Why the Markets Are Rattled By the Fed’s New Normal
Business + Economy

Why the Markets Are Rattled By the Fed’s New Normal

Getty Images/Alex Wong

At his press conference Wednesday, Federal Reserve Chairman Ben Bernanke sought to soothe those who have been enjoying the stock market party of recent months, even as he indicated that he would soon be taking away the punch bowl.

“Our policies are tied to how the outlook evolves. That should provide some comfort to markets, because they should understand, I hope, that we will be providing whatever support is necessary,” Bernanke said in response to a reporter’s question, adding that, “We are determined to be as clear as we can, and we hope you and your listeners and markets will be able to follow what we’re saying.”

Whether the markets followed or not, they clearly found little comfort in the statements from Bernanke and his colleagues on the Federal Open Market Committee. Instead, the S&P 500 closed out Wednesday with a 1.4 percent loss and then followed that by plunging 2.5 percent, the steepest one-day drop since November 2011. After a small rebound on Friday, the index's losses for the week totaled 2.1 percent. it is now 5.6 percent below the all-time high reached on May 22, the same day Bernanke told Congress that the Fed's policy-making committee could decide to reduce its asset purchases in its next few meetings.

The Fed wasn’t the only factor spoiling the party this week. Fresh concerns about the Chinese credit markets and manufacturing sector only added to the unease as investors tried to adjust to a changing market environment.

Yet the Fed’s forecast, accompanied by fairly optimistic economic projections for next year and by what many – including St. Louis Federal Reserve President James Bullard – perceived as relatively little concern about low inflation expectations, signaled a more hawkish stance. “Going forward,” Bernanke said at his press conference, “the economic outcomes that the Committee sees as most likely involve continuing gains in labor markets, supported by moderate growth that picks up over the next several quarters as the near-term restraint from fiscal policy and other headwinds diminishes.”

That outlook injected new risk into the markets. “Given that it has taken several years to nurse the economy into its current state of health, we had expected the Fed to err on the side of caution in assessing the prospects for recovery,” J.P. Morgan’s chief U.S. economist, Michael Feroli, wrote in a note to clients Friday. The Fed’s optimism could still turn out to be justified. “Were the economy to stumble, however,” Feroli wrote, “history may look back on this meeting as one where the Fed once again jumped the gun in embracing better data.”
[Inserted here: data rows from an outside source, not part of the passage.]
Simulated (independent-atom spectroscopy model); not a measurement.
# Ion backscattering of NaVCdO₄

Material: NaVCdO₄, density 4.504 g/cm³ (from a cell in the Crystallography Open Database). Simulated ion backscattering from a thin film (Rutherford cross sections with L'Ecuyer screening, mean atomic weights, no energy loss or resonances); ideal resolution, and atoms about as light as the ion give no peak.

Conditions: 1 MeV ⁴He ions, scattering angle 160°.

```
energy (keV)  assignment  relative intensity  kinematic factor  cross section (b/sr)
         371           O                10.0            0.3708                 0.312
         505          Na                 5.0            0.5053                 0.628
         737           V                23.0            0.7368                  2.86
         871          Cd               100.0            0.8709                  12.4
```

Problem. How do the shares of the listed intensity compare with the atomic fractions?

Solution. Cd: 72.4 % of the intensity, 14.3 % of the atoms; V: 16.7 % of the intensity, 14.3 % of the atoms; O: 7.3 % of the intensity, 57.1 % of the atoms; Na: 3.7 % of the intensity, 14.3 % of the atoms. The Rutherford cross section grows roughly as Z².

Even if the Fed isn’t acting prematurely, it will be creating new uncertainties for investors. Bernanke tried to create a glide path to a new era in which the Fed pulls back its extraordinary support measures, says Brad McMillan, chief investment officer of Commonwealth Financial Network, an independent broker/dealer with more than $71 billion under management. The Fed chairman may have hoped that the markets would adjust gradually to that new view on the horizon. The markets, instead, focused on the final destination – a time when the Fed not only withdraws stimulus, but raises interest rates. “The market did what markets do and said, ‘Ok, if that’s going to happen [eventually] we’re going to trade on that today,’” McMillan says.

Part of the problem, McMillan adds, is that traders are unsure about where prices should be without the Fed’s huge presence in the market. “The Fed has been buying bonds for so long, we really don’t have any sense of where prices would be without that manipulation,” he says. That uncertainty may contribute to further price swings: “I think the markets are trying to find out what the market-clearing price is, and until we find that we’re going to have that volatility.”

Investors may also doubt whether the bankers, now that they have sketched out a road map, can respond to changing economic data as precisely as Bernanke suggested. “The Fed staff is bright, competent and well educated. Yet, the history of Fed projections is, at least by Wall Street folklore, spotty at best,” UBS’s Art Cashin wrote Thursday.

It’s not just Wall Street folklore. As Dylan Matthews of The Washington Post illustrated this week, the Fed’s forecasts since 2009 have been consistently over-optimistic, even as the projected growth rates have been revised lower and lower.

Despite those doubts and the lingering uncertainty about the timing of the Fed’s exit, the market’s dramatic move came as a surprise to many – after all, Bernanke had just told Congress and the world that tapering could start soon. “The reaction looks a bit exaggerated, although market swings can temporarily become self-perpetuating at times like this,” noted Jim O’Sullivan, chief U.S. economist at High Frequency Economics.

Yet the stock pullback, particularly after a long and relatively smooth bull run that had taken the S&P 500 and Dow Jones industrial average to record highs, shouldn’t have been a shock. The market slumped after the Fed ended its two previous rounds of quantitative easing, as Peter Boockvar, the lead portfolio manager for Morgan Stanley’s Excelsior Wealth Management, noted in an email. After QE1 ended in March 2010, the market continued to rally for a few weeks before falling 16 percent in the months that followed. After QE2 ended in June 2011, a similar pattern followed, with the S&P 500 eventually dropping 18 percent from its peak.

Even with those corrections along the way, the stock market’s Fed-fueled gains have been robust. The Dow Jones industrial average has gained more than 12 percent this year, and more than 17 percent over the past 52 weeks. The index has soared 125 percent since March 9, 2009.

“I would call this potentially a healthy adjustment. It’s been incredibly long since the last meaningful adjustment. We were due,” says McMillan. “The Fed is moving back toward normality. It has to move back to normality. Regardless of whether you think it should have been done a year ago, today or a year from now, it has to be done.”